What might Springfield do to boost population growth?

In 1909 its Chamber of Commerce undertook a campaign to make Springfield “the largest city by all odds in the state outside Chicago.” Our best Babbits insisted that there was “no good reason why Springfield” (which then counted some 51,000 people) “shouldn’t become a city with a population of 100,000 within the next 10 years or even sooner.” In fact, the city’s population 10 years or so later, in 1920, was not even 60,000 people, which left it far from Illinois’ No. 2 city. We’ve had nearly a century to catch up, but Springfield today ranks not No. 2 but No. 6 in population, more than 30,000 people smaller than No. 5 Naperville, which in 1910 had 3,500 residents.

The “spring” in Springfield is from “hope springs eternal.” When this paper began publication in 1975, Springfield was again gripped by growth fever. The new university and continued expansion of state government were predicted to cause a modest population boom after a half-century of stagnation. In 1972, the editors of the old Illinois State Journal told readers that the city and county constitute “a growing economic community with virtual unlimited potential for the future.” In 1975, the Midwest Research Institute in Kansas City ranked the city among the nation’s top 30 “excellent” places to live, and the U.S. Department of Commerce predicted a 41.3 percent increase in population by 1990 – a rate nearly double that of the nation as a whole.

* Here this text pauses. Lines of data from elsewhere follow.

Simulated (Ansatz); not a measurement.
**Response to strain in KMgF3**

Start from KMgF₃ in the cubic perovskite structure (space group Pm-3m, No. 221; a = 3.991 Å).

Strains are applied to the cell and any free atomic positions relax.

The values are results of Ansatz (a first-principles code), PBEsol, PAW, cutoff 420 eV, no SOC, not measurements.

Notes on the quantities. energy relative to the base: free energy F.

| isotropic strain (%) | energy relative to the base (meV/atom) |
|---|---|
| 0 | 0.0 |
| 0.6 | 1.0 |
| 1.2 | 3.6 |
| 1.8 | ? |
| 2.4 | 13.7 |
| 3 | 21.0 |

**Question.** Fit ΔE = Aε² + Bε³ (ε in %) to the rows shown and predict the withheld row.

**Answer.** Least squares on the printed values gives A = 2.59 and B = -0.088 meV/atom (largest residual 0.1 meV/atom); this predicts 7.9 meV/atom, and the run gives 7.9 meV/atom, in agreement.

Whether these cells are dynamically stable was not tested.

Catching up to Rockford is not my idea of unlimited potential, but Springfield in the 70s did look ready to boom; in the 1960s it had grown by 10 percent, more than five times faster than it had in the 1950s. But much of that was a result of annexation, which by the mid-1970s had gobbled up pretty much all there was to gobble. That predicted 41.3 percent increase in population turned out to be 15 percent, and rather than begin the 1990s with a population of 130,000, the capital city was home to only 105,000.

The unimpressive growth the city has seen over the past 30 years is expected to continue through 2040, if we’re lucky. The city of Springfield has two population problems. One is the loss of residents to nearby towns, driven mainly by school quality, about which the city can do very little. The other, more general, problem is the loss of residents to other states and Illinois counties – about which the city can do very little. Springfield can’t change state hiring levels. And the city can litter the area with industrial parks like McDonald’s wrappers on a windy day, but  as I mentioned in “Manufacturing crisis,” new factories won’t mean many new jobs. (Yes, Champaign-Urbana has an industrial park and it is buzzing, but that’s because that park is next to the U of I.)

But there is what the city can’t do, and there is what the city doesn't do because it doesn't know that it might. Back in 2009, urbanist Aaron Renn wrote about new kinds of economic development that don’t involve things that move on trucks. Pointing to New York City, he noted that there are good reasons why the deal-makers of the big banks and investment houses have to be in Manhattan. However, their back-office operations, where is done the essentially clerical work that cleans up the mess made by traders every day, don’t have to be there. That work can be outsourced to lower-cost cities that also offer workers affordable housing and better quality of life. And that’s what the finance industry has done, sending jobs to Florida, North Carolina, Delaware and the like.

Several kinds of work lend themselves to this separation of functions. One of them is the law. By “offshoring” prep work for big cases to branches in places outside the Loop, Renn argues, the big Chicago firms could tap a pool of lower-cost lawyers. “Chicago,” he wrote, “might be the only elite city in the country where you can get access to a far lower cost point just by going beyond the immediate metro area.”

Renn argues for Milwaukee and Indianapolis as bases for such operations, but might similar possibilities exist for Springfield lower on the food chain? The city has a white-collar workforce, many of whom at the moment haven’t much to do. It also offers some lifestyle advantages to young lawyers. including a quick drive home to a relatively cheap house. That would seem to make it a good place to open what amounts to legal back-office operations, linked with the state’s economic engine via genuinely high-speed public transportation and super-fast broadband. Springfield would have a bright future as, not a branch office, but a branch city.

Ah, but that would have required lobbying and development efforts that should have begun a decade ago at least. And that would have required – and aldermen, I hope you’re reading – hiring professionals who can keep the city alert to what people like Aaron Renn are thinking. By now, a different kind of future might loom; it would be nice if the city undertook to find out what it is.